To get the id value dynamically

Kumar786 · March 6, 2019, 5:36am

Hi,

I have .html file and need to get the id value based on the latest modified date from the html file.

output : 1456 .

Thanks in advance

Here is the .html file

<html>
<head><title>Index</title>
</head>
<body>
<h1> BI EI Team</h1>
<pre>ID   Last modified      Size</pre><hr/>
<pre>
<a href="1456/">1456/</a>  01-Mar-2019 15:49    108MB
<a href="4561/">4561/</a>  28-Feb-2019 11:08    121MB
</pre>
<hr/>
</body>
 </html>

RudiC · March 6, 2019, 5:44am

Welcome to the forum.

Please become accustomed to provide decent context info of your problem.

It is always helpful to carefully and detailedly phrase a request, and to support it with system info like OS and shell, related environment (variables, directory structures, options), preferred tools, adequate (representative) sample input and desired output data and the logics connecting the two including your own attempts at a solution, and, if existent, system (error) messages verbatim, to avoid ambiguities and keep people from guessing.

So - what have you tried so far?
Do you have GNU date available, or another version that allows a to-be-operated-upon-date parameter?

Kumar786 · March 6, 2019, 6:02am

Thanks Rudic,

I tried with below command but not accurate value am getting.

cat file.html |grep "<a href=" | head -2 |awk -F ">" '{print $2}

output : 1456/</a

RudiC · March 6, 2019, 6:22am

There is a closing single quote missing in your command pipeline, and the output will be the two lines with data from your input file:

1456/</a
4561/</a

Please be aware that none of the usual *nix text tools is well suited to handle *ml or similar data; any solution based on those will be crooked.

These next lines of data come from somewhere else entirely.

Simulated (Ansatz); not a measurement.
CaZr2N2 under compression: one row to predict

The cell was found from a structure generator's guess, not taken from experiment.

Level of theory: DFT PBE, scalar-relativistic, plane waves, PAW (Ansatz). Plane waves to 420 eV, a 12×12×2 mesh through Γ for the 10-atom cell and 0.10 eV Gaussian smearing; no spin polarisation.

What is the essential criterion to identify the lines to extract from your html file? I used the field count (NF > 4) in this approach:

awk -F"[- :/]*" '
        {gsub (/<[^>]*>/, "")
        }
!NF     {next
        }
NF > 4  {print $4, $3, $2, $5, $6, $1
        }
' file | LC_ALL=C sort -nr -k1,1 -k2,2Mr -k3 | head -1 | cut -d" " -f6
1456

It depends on sort (GNU coreutils) to sort abbreviated month names.

Kumar786 · March 6, 2019, 6:23am

Hi ,

I achieved the result as my own. Is there any better way to do this.

cat file.html | grep "<a href=" | head -2 |awk -F ">" '{print $2}'| awk -F "/" '{print $1}'

Thx

joker · March 6, 2019, 6:59am

If you really want the id of the newest match, take RudiCs snippet. If you just assume that the first match is the newest, you can go simpler by using that:

awk 'match($0,/<a href="([0-9]+)/,res) {print res[1];exit}' data.html

If someone wants to use a parser for more robust operation, one can use this as a starting point:

xmlstarlet sel -t -v "/html/body/pre" data.html  | awk '/^\s*[0-9]+\// {print $1,$2}'


# output 

1456/ 01-Mar-2019
4561/ 28-Feb-2019

Note: I assume only gnu awk supports match(subject,pattern,array) Other variants of awk only support 2 parameter match like match(subject,pattern), which will cause a syntax error here.